Read time: 10 min

I have always had a fascination with the way things work. Since I was a kid, I would constantly take things apart, re-assemble them and try to make them better. Machinery and I just get along real well. Recently on an urban exploration “vacation” with 3 of my friends, a location came up that really got me excited. It was an old coal breaker in Pennsylvania called “St. Nicholas Coal Breaker”. How cool is that right? Still full of old machinery, workman’s boots, control panels, wooden dies for giant machine castings, this really was an industrial playground and I was super excited.
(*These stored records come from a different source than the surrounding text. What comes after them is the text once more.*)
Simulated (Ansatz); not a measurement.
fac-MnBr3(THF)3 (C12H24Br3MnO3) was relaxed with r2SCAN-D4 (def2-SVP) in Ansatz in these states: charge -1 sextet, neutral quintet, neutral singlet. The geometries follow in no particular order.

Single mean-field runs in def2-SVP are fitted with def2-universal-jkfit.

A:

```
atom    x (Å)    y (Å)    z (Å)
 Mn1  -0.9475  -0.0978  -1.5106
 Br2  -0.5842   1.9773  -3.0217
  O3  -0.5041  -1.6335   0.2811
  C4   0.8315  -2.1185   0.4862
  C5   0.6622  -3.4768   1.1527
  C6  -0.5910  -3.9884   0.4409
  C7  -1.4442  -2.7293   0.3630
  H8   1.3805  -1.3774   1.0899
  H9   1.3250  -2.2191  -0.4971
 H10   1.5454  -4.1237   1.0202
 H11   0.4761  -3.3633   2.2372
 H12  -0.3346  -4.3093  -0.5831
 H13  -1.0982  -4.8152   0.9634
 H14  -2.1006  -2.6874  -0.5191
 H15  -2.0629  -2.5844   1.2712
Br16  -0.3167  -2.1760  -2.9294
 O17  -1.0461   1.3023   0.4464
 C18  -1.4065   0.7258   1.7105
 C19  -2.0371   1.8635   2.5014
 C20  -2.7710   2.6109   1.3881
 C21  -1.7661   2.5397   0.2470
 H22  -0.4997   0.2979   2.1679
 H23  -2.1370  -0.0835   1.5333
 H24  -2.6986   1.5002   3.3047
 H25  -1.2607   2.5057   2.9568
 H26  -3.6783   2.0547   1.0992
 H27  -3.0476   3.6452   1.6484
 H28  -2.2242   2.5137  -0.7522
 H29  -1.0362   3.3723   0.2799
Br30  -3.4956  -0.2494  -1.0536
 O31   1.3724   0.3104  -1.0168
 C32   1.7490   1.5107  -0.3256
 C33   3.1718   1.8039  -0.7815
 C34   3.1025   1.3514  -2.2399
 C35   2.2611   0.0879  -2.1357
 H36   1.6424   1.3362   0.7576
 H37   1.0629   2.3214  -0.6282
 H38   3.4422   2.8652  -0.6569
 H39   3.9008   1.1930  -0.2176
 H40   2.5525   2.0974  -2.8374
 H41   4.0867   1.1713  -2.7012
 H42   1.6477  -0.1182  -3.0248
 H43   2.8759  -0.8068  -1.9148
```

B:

We gained instructions on entry to this place from a friend. And we followed those instructions to the letter. We got there, parked in a special location, grabbed our camera backpacks and headed in. No sweat right? Well, wrong. Lots of sweat actually. On this day it was 98°F and not a cloud in the sky. The ground there was all old slag from the mine. Black, sandy and extremely hot. Kind of like squishy black top that doesn’t stick to your feet. So we walk about a half mile down what looks like a black dirt road and in the distance we can see the breaker. It is a huge Goliath of a building and even though it’s over 500 yards away it towers over everything. 10 stories of steel and concrete. A few numbers to wrap your head around while we turn around and try find another way in as the cliffs and piles of slag we encounter block our way.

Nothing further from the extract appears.